Ethos, Pathos, Logos
Posted by Michael Dickens on July 16, 2012
These three concepts constitute Aristotle’s appeals: ethos, an appeal to character; pathos, an appeal to emotion; and logos, an appeal to logic. Although these rhetorical strategies have a longstanding history, this three-pronged model does not effectively represent honest rhetoric.
Ethos usually manifests as an appeal to authority, in which the author explains that his argument comes from a credible source and is therefore correct. This is not a distinct type of argument, but actually a subset of logos. An appeal to authority, when done properly, forms a logical argument:
1. This authority figure is usually correct on this subject.
2. This authority figure claims X is true.
3. Therefore, X is probably true.
Of course, an appeal to authority can be done improperly, such as when it uses a non-expert or makes a more strict claim than it can (i.e., this authority figure claims X is true, therefore X must be true). Such incorrect applications are fallacious. But when used correctly, an appeal to authority—ethos—is simply a type of logos.

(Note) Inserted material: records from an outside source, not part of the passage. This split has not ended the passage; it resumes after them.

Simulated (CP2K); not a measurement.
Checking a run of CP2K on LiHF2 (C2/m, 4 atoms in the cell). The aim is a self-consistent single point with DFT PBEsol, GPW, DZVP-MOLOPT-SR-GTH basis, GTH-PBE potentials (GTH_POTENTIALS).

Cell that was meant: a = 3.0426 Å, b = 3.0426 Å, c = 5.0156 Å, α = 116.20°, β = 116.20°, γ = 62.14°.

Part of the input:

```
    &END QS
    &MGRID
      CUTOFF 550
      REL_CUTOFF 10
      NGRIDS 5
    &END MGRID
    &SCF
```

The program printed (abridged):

Sometimes, ethos may represent the reverse: an attempt to demonstrate that one’s opponent is not credible—an argument ad hominem. This type of argument is nearly always fallacious. And in this case as well, if it is not fallacious then it can be expressed as a logical argument and is therefore a subset of logos.
Of Aristotle’s three strategies, pathos has the least sway. An appeal to emotion is a logical fallacy: it represents an attempt to subvert the reader’s sense of reason. According to Fallacy Files, “Appeals to emotion are always fallacious when intended to influence our beliefs, but they are sometimes reasonable when they aim to motivate us to act.” (More on this second clause in a future essay.)
The emotional appeal probably occurs more frequently than any other logical fallacy, but that makes it no less fallacious. A strong rhetorician makes frequent use of emotional appeals, but an honest debater uses emotion only as a supplement to logical argumentation, and only, as Fallacy Files explains, to motivate the reader to action.
Logos—the appeal to logic—represents the only true means of argumentation. Any other form of argument is, by definition, unsound. Logos is the only of Aristotle’s appeals that holds serious rational merit, and therefore deserves the greatest consideration. Ethos and pathos do not deserve to rest on the same plane as logos; any non-logical form of argumentation exists either to supplement or to subvert logic.
A Better Model
Sound argument rests not on three pillars, but on one: the pillar of logic. But there is no reason to consider argumentation as a single thing: one could devise a number of models to represent the process of rational thought in different terms. It could be represented as the unity of pure reason a priori and factual information a posteriori; it could be thought of as a logical core with branches representing the myriad logical fallacies. Either of these models would make a more effective model than Aristotle’s appeals, and surely there exist even better models than these.
Instead of teaching Aristotle’s rhetorical devices to debaters and writers, we should teach how to speak and write persuasively without resorting to logical fallacies, and how to identify and respond to fallacious reasoning when others use it. If people understand how to form strong logical arguments and avoid emotional appeals and reactions, we as a society will be empowered to make wiser decisions—and side with the people who are the most correct rather than the most persuasive.